Re: My ideas about infinity in Scheme (revised) Chongkai Zhu (23 May 2005 05:34 UTC)
Re: My ideas about infinity in Scheme (revised) Aubrey Jaffer (27 May 2005 15:11 UTC)

Re: My ideas about infinity in Scheme (revised) Aubrey Jaffer 27 May 2005 15:10 UTC

 | Date: Mon, 23 May 2005 13:33:49 +0800
 | From: "Chongkai Zhu" <xxxxxx@citiz.net>
 |
 | ======= Aubrey Jaffer wrote: =======
 | >
 | >  | Date: Fri, 20 May 2005 10:28:12 +0800
 | >  | From: "Chongkai Zhu" <xxxxxx@citiz.net>
 | >
 | >  | For the same reason, the syntax of "indeterminate" should be "0/0"
 | >  | (exact) and "nan.0" (inexact).  The names +inf.0, -inf.0 and nan.0
 | >  | were borrowed from PLT scheme.
 | >
 | > While the number syntax of R5RS can be readily extended to include
 | > +inf.0, -inf.0 (because of the leading sign). "nan.0" runs afoul of
 | > R5RS 2.1 Identifiers:
 | >
 | >    ... in all implementations a sequence of letters, digits, and
 | >    "extended alphabetic characters" that begins with a character that
 | >    cannot begin a number is an identifier.
 | >
 | > If NAN.0 is syntactically a number, then NOT, NULL-ENVIRONMENT, NULL?,
 | > NUMBER->STRING, NUMBER?, and NUMERATOR are not identifiers.
 |
 | PLT Scheme has both "+nan.0" and "-nan.0", and it actually doesn't have
 | "nan.0". So actually it doesn't run afoul of R5RS. A tricky solution.

In MzScheme version 205:

-nan.0                  ==>  +nan.0
(eq? +nan.0 -nan.0)	==>  #t

 | >  | Another rationale is utility.  For example, interval arithmetic
 | >  | will need exact infinity.
 | >
 | > I have used interval arithmetic in Scheme (coding #f for infinity).
 | > Why does it need exact infinity?
 |
 | Although you use #f for infinity, it means an exact infinity.

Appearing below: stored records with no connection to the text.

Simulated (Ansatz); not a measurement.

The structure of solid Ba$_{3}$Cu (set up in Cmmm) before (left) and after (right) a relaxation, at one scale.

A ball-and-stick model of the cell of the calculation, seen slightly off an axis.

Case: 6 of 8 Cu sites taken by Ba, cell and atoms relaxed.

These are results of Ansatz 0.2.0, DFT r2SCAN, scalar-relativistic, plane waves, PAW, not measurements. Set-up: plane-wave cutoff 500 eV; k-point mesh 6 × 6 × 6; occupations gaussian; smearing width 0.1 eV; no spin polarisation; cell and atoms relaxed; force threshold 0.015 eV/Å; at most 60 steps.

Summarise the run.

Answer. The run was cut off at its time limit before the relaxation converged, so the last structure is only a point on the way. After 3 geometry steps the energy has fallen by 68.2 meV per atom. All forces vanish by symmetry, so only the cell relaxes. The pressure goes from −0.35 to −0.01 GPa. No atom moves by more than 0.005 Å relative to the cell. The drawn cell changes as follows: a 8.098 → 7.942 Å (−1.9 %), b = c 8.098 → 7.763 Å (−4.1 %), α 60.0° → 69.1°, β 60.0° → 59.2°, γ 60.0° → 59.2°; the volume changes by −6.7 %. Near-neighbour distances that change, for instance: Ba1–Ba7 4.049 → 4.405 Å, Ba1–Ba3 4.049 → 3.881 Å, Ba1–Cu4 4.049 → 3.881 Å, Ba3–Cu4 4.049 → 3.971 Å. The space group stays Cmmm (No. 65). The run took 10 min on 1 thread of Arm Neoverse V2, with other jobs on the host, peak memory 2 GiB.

You have not seen the interval arithmetic implementation I used.
Don't presume to know its details.

 | If we have exact infinity, than an interval is a pair of two rational,
 | which will simplify the code of interval arithmetic (and made it more
 | readable).

In the interval arithmetic package I used, all rational non-integers
were inexact.  Thus an interval could be designated by two inexact
real numbers; which would include the two real infinities.

 | But how can you ensure the limit always return the right answer?  I
 | read the reference implementation only to find that it is a
 | numerical one and can be easily cheated.

It is possible to fool LIMIT, but it is possible to fool any
programmed transcendental function.  The rewritten specification of
limit (Re: [srfi-70] Limit) is much clearer about its conditions for
operation.

 | AFAIK, CASs do some limits symbolically.  And I can accept a CAS
 | give some wrong result (even different CASs return different result
 | giving the same input).  But Scheme can't do so.  Then must be an
 | exact algorithm to do each thing in a Scheme spec!

All the inexact operations and functions in Scheme return approximate
presults.

 | > (limit (lambda (x) (/ (sin x) x)) 0 1.0e-9)
 | 1.0
 | > (limit (lambda (x) (/ (sin x) x)) 0 1)
 | bug /: division by zero

The revised LIMIT has a provision:

    z2 should be chosen so that proc is expected to be monotonic or
    constant on arguments between z1 and z1 + z2.

So LIMIT gets it correct with a z2 (much) smaller than 1.

 | > (limit (lambda (x) (if (exact? x) 1 0)) 0 1.0e-9)
 | 0
 | > (limit (lambda (x) (if (rational? x) 1 0)) 0 1.0e-9)
 | 1
 |
 | Note that the final case can't be solved with any numerical method.

I will add a provision:

  PROC must be continuous on the half-open interval ( Z1 to Z1 + Z2 ].